Therefore, he went to look for them, while he was still playing his flute, tired of walking and playing. He finally found them. He was amazed at what he saw. his goats were running, bleating, jumping, and everyone was very excited.

Dancing and singing

After observing them, he realized that they were chewing on the leaves and fruits of a plant. He had never seen them before. Kaldi also decided to try the fruits, and soon after he began to feel more energy, happiness, he began to dance and sing with his goats.

Kaldi, very ecstatic and expectant, took some of these fruits and branches to the religious superior of a nearby monastery, the monks upon receiving them, boiled the berries, and tasted the resulting infusion, discovering that with them, they could stay awake and energized.

They started using it as a stimulant, to maintain vitality or to stay awake at night to pray.

Besides, by chance. ‘ also realized that these beans could be roasted and could make a drink that had the same effect and tasted more pleasant. “

Drying coffee

One day two monks named Sciadli and Aydrus were collecting coffee when the rain caught up with them in the field. Upon arrival at the monastery, they left the harvested coffee beans drying near the stove while they went to pray.

When they returned, they found a delightful smell that invaded the entire room and the roasted coffee beans; We could say then, that this was the discovery of coffee roasting.

Thus, this drink was considered religious in its beginnings, later stimulating. It was also given to warriors to fight in battles, it even happened to be considered a somewhat magical drink with healing powers, and finally, this infusion became, in the social drink of the Arab world.

Eventually, this infusion became the social drink of the Arab world, and from there, it spread across the globe. So who first invented coffee, well Kaldi is thought to be the first.


The First Steps of Coffee Harvesting

It is important to state that there are other stories of the origin of coffee and all of them, like the above, take place on the Ethiopian plateau. Modern technology and advancements in genealogy have allowed us to trace the origins of the coffee plant back to Africa, and it is most likely, although not certain, that coffee originated from Ethiopia, and this is a, mostly undisputed, general consensus.

No one is certain at which point people started roasting and brewing coffee beans like we do today; although the story above states it, such a quick journey from coffee cherry to roasted cup of coffee is deemed pretty unlikely.

Either way, the drink of coffee began spreading across the Arabian peninsula and the Muslim world, with Yemen usually believed to being coffees first destination after leaving Ethiopia. By the end of the 16th century it was spread through the rest of the Middle East, Persia, and Turkey.

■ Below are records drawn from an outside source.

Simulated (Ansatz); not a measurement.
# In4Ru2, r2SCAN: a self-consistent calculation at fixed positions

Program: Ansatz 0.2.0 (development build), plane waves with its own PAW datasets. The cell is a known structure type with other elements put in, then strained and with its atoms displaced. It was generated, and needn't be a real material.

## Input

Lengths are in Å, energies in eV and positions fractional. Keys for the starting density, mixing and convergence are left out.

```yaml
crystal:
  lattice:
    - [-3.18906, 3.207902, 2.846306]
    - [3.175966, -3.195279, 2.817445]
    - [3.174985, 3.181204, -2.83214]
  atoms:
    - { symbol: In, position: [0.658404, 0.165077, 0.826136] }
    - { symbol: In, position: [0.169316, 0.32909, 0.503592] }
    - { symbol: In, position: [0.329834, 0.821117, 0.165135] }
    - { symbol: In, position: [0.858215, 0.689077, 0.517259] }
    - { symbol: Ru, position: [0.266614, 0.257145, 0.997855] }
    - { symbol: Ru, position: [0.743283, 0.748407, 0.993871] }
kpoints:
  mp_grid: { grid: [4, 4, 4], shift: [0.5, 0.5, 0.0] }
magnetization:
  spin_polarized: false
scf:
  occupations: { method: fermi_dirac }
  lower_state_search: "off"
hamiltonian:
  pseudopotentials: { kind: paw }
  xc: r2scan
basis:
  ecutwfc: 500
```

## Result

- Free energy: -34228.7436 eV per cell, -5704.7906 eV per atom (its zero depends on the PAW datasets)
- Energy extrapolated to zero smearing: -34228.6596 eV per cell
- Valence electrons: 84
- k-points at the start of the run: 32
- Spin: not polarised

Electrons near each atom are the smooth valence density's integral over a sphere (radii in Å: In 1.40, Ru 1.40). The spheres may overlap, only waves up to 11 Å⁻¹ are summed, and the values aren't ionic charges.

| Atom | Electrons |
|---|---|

The Arabs kept a monopoly on coffee production by either boiling, roasting, or baking the beans before they left the region in order to ensure that they would not germinate if planted. So how did coffee, now planted in over 70 countries, escape the monopoly held upon it by the Arabs?

The Expansion of Coffee

The first green or unroasted coffee beans to be smuggled away from their homeland, and the monopoly held on them by the Arabs, were smuggled out by a man called Sufi Baba Budan.

He is revered by both the Muslim and Hindu traditions for this singular act of smugglary ( I think that is a word), and is often depicted with seven green coffee beans strapped to his chest; although some accounts of the story tell us that he hid them in his beard.

Sufi took these beans and planted them in his native India, in Mysore to be precise. It is from here that coffee is said to have spread to Europe before being taken by colonizers to their colonies and spread further afield.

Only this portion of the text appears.